The trainer knows O’Tauto is no Apache Cat, but he sees a lot of upside in the lightly raced horse. “He’s getting better all the time, and is slowly working out where the winning post is”, said Greg. “I’m confident he’ll handle a mile and I’m hoping he’ll stretch out to 2000 metres. We’ll look at the Australian Guineas, and maybe the Randwick Guineas if he keeps improving”.
Greg has had a tough few months coming to terms with the loss of his father and best mate Laurie Eurell, who passed away last October. Laurie had been a horseman in his early days, but devoted his later life to his thriving plumbing business in Sydney. He employed 80 people or more, for many years. “He would ring me every week to see where the horses were running, and what I thought of their prospects. I miss those phone calls”, said Greg.
Laurie was quietly chuffed when his three grandsons followed him into the plumbing trade. Two of Greg’s boys Tim (33) and Nick (32) are running their own plumbing business, while Samuel (24) works for his brothers.

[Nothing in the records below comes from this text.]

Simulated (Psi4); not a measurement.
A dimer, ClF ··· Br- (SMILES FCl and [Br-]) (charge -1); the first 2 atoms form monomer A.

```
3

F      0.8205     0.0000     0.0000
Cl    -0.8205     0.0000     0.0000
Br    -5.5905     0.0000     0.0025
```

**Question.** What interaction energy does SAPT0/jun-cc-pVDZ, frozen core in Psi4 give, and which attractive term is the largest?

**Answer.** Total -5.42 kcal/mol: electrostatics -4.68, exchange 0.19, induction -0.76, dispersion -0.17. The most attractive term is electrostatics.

There wouldn’t be a horse trainer alive who hasn’t regretted his lot in life, when things are going wrong and the winners have dried up. “Of course I’ve had moments when I wished I’d followed dad into the plumbing game, but those thoughts disappear pretty quickly”, said Greg this week. “I chose a life with horses and I wouldn’t change it. I can’t imagine my life without a horse like Apache Cat, or basking in the afterglow of a Cox Plate win. I’m glad I experienced the thrill of sailing over a giant six bar jump on old Johnny Mac. And come to think of it, how else would I have ever copped a gold watch from the Duke Of Edinburgh”.